Ambitious Academics and the Ex-Factor

I interviewed for Arizona at the AALS in DC, met lots of great candidates, and we are starting to have people to Tucson. Some candidates, it was reliably rumored, already held offers, and others are certainly starting to get them at schools around the country. Surely candidates considering multiple offers will look at scholarly impact studies and rankings, such as this interesting one from Professor Michael J. Yelnosky at Roger Williams. Most such studies focus on the current faculty, an important factor, but candidates thinking about mobility in the future should also examine the size and strength of the former faculty. I don’t mean to plug my former employer Western New England College School of Law, but I use them as an example because I know their track record in giving people opportunities to move. A fairly complete list of ex-faculty includes:

Len Baynes at St. Johns, Wendy Gordon at Boston University, Jim Gardner at Buffalo, the late Chris Iijima formerly at Hawai’i, Val Vojdik at West Virginia, Robin Kundis Craig at Florida State, Sue Liemer at Southern Illinois, Jay Mootz at Penn State, Lenese Herbert at Albany, Eric Miller at St. Louis, the late Bill Lash who taught at George Mason, Madeleine Placensia at Tulsa, Keith Werhan at Tulane, me at Arizona, and Don Dunn, Dean of the University of La Verne College of Law. On three occasions, two faculty members independently lateraled to the same school: Dennis Patterson and Don Korobkin to Rutgers, Camden, Scott Howe and Dennis Binder to Chapman, David Moss to Wayne, and Joan Mahoney, to be Wayne’s Dean. Taylor Flynn went to Northeastern and came back.

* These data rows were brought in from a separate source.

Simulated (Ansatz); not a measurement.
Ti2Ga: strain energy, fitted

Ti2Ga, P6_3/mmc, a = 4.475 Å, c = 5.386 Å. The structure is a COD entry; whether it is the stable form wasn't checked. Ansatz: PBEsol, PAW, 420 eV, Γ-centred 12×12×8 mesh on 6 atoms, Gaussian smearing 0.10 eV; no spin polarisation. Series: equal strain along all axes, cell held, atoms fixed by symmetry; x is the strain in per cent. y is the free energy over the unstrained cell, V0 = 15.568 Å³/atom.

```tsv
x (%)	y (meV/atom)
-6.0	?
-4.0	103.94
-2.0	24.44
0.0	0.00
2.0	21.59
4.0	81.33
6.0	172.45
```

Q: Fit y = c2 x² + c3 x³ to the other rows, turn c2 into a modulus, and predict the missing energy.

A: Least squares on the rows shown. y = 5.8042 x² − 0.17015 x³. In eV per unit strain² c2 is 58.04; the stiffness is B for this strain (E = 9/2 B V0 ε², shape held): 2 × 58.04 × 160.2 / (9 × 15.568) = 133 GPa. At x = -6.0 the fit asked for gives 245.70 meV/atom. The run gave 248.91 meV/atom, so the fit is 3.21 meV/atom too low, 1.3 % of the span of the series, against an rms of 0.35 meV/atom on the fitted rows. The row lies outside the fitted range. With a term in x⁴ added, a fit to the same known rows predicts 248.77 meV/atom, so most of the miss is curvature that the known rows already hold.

While teaching where Wendy Gordon taught back in the day does not automatically make you as smart or productive as Wendy Gordon, a strong history of mobility suggests effective support for scholarship and the presence of colleagues who can offer good feedback. It also may suggest that a school is trying to hire the best teachers and scholars that it can, without worrying about the probability that the candidate will stay on the faculty for life. At Western New England, the policy was if you love somebody set them free; reportedly, the long-time dean’s opinion was that it was better to get a good person for a year or two than not to have them at all. If a school has a policy like this, other schools will know, and look at that school as a potential source for laterals. By contrast, I’ve heard rumors of schools refusing to let faculty take visits, for fear that they will be lured away.

I don’t expect schools to advertise that lots of teachers have moved on, and it would probably be impolitic to ask, at least before having an offer in hand. Over time, systematic data will be available from the Dan FIller lateral move posts (2007 here, 2006 here) But until a complete study is done, I’d advise candidates interested in the possibility of future mobility to discreetly investigate the history of lateralization in schools they are considering.